St Paddy’s with the Red White and Blue

Linda Burton posting from Sierra Vista, Arizona while traveling from Austin, Texas to Phoenix, Arizona — I have a grandson in the US Army. Brett is tall, good-looking, smart, and someone you’d be proud to know. He’s adapted well to Army life; is excited about the opportunities ahead. He did his basic at Fort Jackson in South Carolina, and now is posted to Fort Huachuca in southern Arizona for most of this year. I detoured my Austin-to-Phoenix route to pay him a visit.

Fort Huachuca is home of the U.S. Army Intelligence Center and the U.S. Army Network Enterprise Technology Command (NETCOM)/9th Army Signal Command. It’s also the headquarters of the Military Affiliate Radio System (MARS), the Joint Interoperability Test Command (JITC), and the Electronic Proving Ground (EPG).

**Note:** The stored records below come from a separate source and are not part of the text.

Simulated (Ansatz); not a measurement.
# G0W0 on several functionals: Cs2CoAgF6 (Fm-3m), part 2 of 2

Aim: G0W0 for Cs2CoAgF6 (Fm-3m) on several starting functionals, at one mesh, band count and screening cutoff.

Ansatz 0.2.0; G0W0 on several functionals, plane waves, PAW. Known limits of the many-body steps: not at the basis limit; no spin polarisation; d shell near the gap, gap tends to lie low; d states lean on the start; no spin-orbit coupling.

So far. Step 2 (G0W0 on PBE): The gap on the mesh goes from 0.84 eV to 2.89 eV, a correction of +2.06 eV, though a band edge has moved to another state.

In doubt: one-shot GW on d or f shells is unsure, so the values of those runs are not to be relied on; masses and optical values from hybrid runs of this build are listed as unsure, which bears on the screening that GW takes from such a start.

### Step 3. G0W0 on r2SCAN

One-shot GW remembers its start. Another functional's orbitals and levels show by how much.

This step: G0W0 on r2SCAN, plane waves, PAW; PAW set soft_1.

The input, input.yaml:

Sounds confidential, and it is. Brett already has “a bunch of” security clearances, and couldn’t tell me much about the things he’s learning there. The base is 15 miles north of the Mexican border, adjacent to the town of Sierra Vista, at the foot of the Huachuca Mountains. “Huachuca” comes from an obscure Indian language describing a “place of thunder.” There was a light dusting of snow still visible on the north side of the mountains when I arrived. The winds were strong and more snow was, maybe, on the way.

I picked up Brett at his “dorm” – he shares a room, it’s much like college life, he said. He showed me his classrooms, the family housing where some of his friends live, the on-base elementary school, the ball fields and batting cages, the commissary, even the dental office. It’s self-contained and neat, pretty in its sparseness. And though it is miles and miles from most of the world, it’s not too far from I-HOP, Texas Roadhouse, the Cineplex, and Sierra Vista’s mall.

A stop by my room to visit the cats (Brett gave Jack to me when he was so tiny he fit in our hands, the only male of Cleo’s litter), then we celebrated St Paddy’s Day with Roadhouse steaks. After-dinner shopping at the mall resulted in a suit, a handsome pin-stripe gray, blue shirt to set it off, not for any special occasion but because, Brett said, “Sometimes you just want to look nice.”

Brett pointed out the Buffalo Soldiers on a sign, telling me a little of the history of the Fort. A product of the Indian Wars of the 1870s and 1880s, the site was selected because it had fresh running water, an abundance of trees, excellent observation in three directions, and protective high ground for security against Apache tactical methods.

Camp Huachuca was redesignated a fort in 1882. It was a supply base for the Geronimo campaign, retained after his surrender because of continuing border troubles. In 1913, the 10th Cavalry “Buffalo Soldiers” arrived, joining General John J. Pershing in the 1916 expedition into Mexico. During World War I, it was assigned the mission of guarding the United-States-Mexico border. Today, its training and purpose focus on borders stretching all around the world.